Why things work better than strings

Human beings are natural organisers; we spend our entire lives classifying things, grouping and ordering things and comparing and contrasting things with other things. It's probably a trait that helped us survive and evolve - being able to distinguish one type of four-legged furry creature (a sheep - eat it) from another four-legged furry creature (a lion - run away from it) must have been a useful survival skill. The process through which we organise the things in our world is very much about building taxonomies, even when we don't recognize that process. Perhaps it's the very fact that it is so deeply embedded in the way we think that makes it so difficult to spell out the basic rules when it comes to taxonomies of information. It's a shame, because it isn't that complex. So here goes; I'm going to talk a bit about taxonomies here and try to give the topic some language that helps spell out some of those rules. Later on I'm going to move out into the broader world of ontologies, but that's not the main focus, so let's start closer to home.

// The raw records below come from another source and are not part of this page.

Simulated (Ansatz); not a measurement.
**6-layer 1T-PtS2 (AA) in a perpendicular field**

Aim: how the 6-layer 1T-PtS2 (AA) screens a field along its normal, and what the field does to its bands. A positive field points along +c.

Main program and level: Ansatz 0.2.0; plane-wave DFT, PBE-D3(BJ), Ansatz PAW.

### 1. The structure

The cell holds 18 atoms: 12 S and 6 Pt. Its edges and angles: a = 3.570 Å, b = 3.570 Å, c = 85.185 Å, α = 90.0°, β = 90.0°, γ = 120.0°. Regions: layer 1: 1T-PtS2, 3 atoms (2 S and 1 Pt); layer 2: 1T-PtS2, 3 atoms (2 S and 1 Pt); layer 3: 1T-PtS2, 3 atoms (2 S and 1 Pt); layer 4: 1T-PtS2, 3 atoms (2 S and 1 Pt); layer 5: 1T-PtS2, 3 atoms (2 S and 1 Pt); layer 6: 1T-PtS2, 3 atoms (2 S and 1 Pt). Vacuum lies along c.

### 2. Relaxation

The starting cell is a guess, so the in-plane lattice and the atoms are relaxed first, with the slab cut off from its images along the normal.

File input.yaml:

Simply put, a taxonomy is a collection of things that we can arrange into a logical structure - a structure that helps us to explore the relationships between those things in a meaningful manner. The pet in your house may be a Yellow Labrador. That means it's a type of Labrador, but it's different from a Black Labrador. A Labrador is a breed of domesticated dog, but it's different from other breeds such as Border Terriers and Spaniels. A domesticated dog is a type of dog that is different from wolves, foxes and dingos, and a dog is a carnivore that's different from lions, tigers and cats. All of these things are mammals, and four-legged, and fur-bearing, and animals, and living things. We just built a taxonomy of living things that helps us to group, organise, compare and contrast those things. People often use a tree structure to illustrate the hierarchical nature of taxonomies.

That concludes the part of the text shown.